In one of my exercise sheets I have the following question;
Let $f,g: \mathbb{N}\longrightarrow\mathbb{R}$ be positive functions with $f(n) \in O(g(n))$. Prove or disprove; $\ln(f(n)) \in O(\ln(g(n))$.
I first thought this would be the case since ln is a monotonically increasing function ( derivative is positive ) the asymptotic ordering of these functions wouldn't be affected. But then there was an example stuck in my mind and which I have later on seen on the internet as well.

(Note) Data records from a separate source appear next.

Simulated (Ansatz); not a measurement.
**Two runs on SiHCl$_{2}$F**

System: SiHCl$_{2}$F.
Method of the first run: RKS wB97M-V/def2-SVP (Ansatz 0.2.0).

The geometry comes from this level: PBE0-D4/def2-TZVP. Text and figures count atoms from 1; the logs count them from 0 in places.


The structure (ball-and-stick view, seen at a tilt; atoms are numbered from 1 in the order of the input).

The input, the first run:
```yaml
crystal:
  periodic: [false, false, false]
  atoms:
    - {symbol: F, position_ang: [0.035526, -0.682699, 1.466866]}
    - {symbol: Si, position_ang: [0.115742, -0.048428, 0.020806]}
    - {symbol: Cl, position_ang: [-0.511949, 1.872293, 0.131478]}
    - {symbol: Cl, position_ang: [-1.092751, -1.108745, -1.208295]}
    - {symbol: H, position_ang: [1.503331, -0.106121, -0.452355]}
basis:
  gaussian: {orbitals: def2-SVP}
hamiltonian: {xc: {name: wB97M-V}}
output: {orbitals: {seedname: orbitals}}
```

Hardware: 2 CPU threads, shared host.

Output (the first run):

Let $f(n) = 2^n,g(n)=3^n$. Since $f(n) \in O(g(n))$ given $\lim_{n\to \infty} \frac{3^n}{2^n}=\infty$. Then $\ln(f(n))=n*\ln 2$ and $\ln(g(n))=n*\ln 3$ which leads to $ 0< \lim_{n\to \infty} \frac{n*\ln 3}{n*\ln 2} < \infty$ which implies $\ln (f(n)) \in \Theta(\ln(g(n)))$. The growth rates have changed yes but since $\Theta(f) = O(f) \cap\Omega(f)$ isn't, technically speaking, $\ln(f(n)) \in O(ln(g(n)))$ ? I am a bit confused as going by my own steps the initial assumption seems right but I am not entirely convinced for either possibility. Because if this is correct I feel like I can extend the same idea for exponentiation as well maybe.
Anything to prove or disprove the statement with an explanation would be really welcome as I am a bit lost at the moment.
In this answer, I'll denote by $\log$ the natural logarithm, which is equivalent to the $\ln$ notation you use (this is just a personal preference).
The claim is not true in general. Define $f,g:\mathbb{N} \to \mathbb{R}$ by $f(n) = 1 + 1/n$ and $g(n) = 1 + e^{-n}$. We can first note that each of the four functions $f(n), g(n), \log f(n), \log g(n)$ are positive for all natural $n$. We also note that $f(n) \in O(g(n))$, since $\lim_{n \to \infty} \frac{f(n)}{g(n)} = 1$. On the other hand, since $\log f(n) = \log(1 + 1/n) \sim 1/n$ and $\log g(n) = \log(1 + e^{-n}) \sim e^{-n}$ as $n \to \infty$, we have that $$\lim_{n \to \infty} \frac{\log f(n)}{\log g(n)} = \lim_{n \to \infty} \frac{1/n}{e^{-n}} =\lim_{n \to \infty} \frac{e^n}{n} = \infty $$ so that $\log f(n) \notin O(\log g(n))$.
The claim does hold if $\alpha = \liminf_{n \to \infty} g(n) > 1$ and $f(n) \geq 1$ for all but finitely many $n$. In this case, if $f(n) \in O(g(n))$ then for some constant $C>0$, we have that $f(n) \leq Cg(n)$ for large $n$. Hence $$\limsup_{n \to \infty} \frac{\log f(n)}{\log g(n)} \leq \limsup_{n \to \infty} \frac{\log Cg(n)}{\log g(n)} = \limsup_{n \to \infty} \frac{\log C + \log g(n)}{\log g(n)} = 1 + \limsup_{n \to \infty} \left(\frac{\log C}{\log g(n)}\right)$$ $$\leq 1 + \frac{\log C}{\log \alpha} < \infty$$
so that $\log f(n) \in O(\log g(n))$.
In particular, this means that if $f(n), g(n) \xrightarrow[n \to \infty]{} + \infty$, then indeed the implication $f \in O(g) \rightarrow \log f \in O(\log g)$ holds, and this is most likely what we will encounter in practice (e.g., in computer science when analyzing algorithms, say).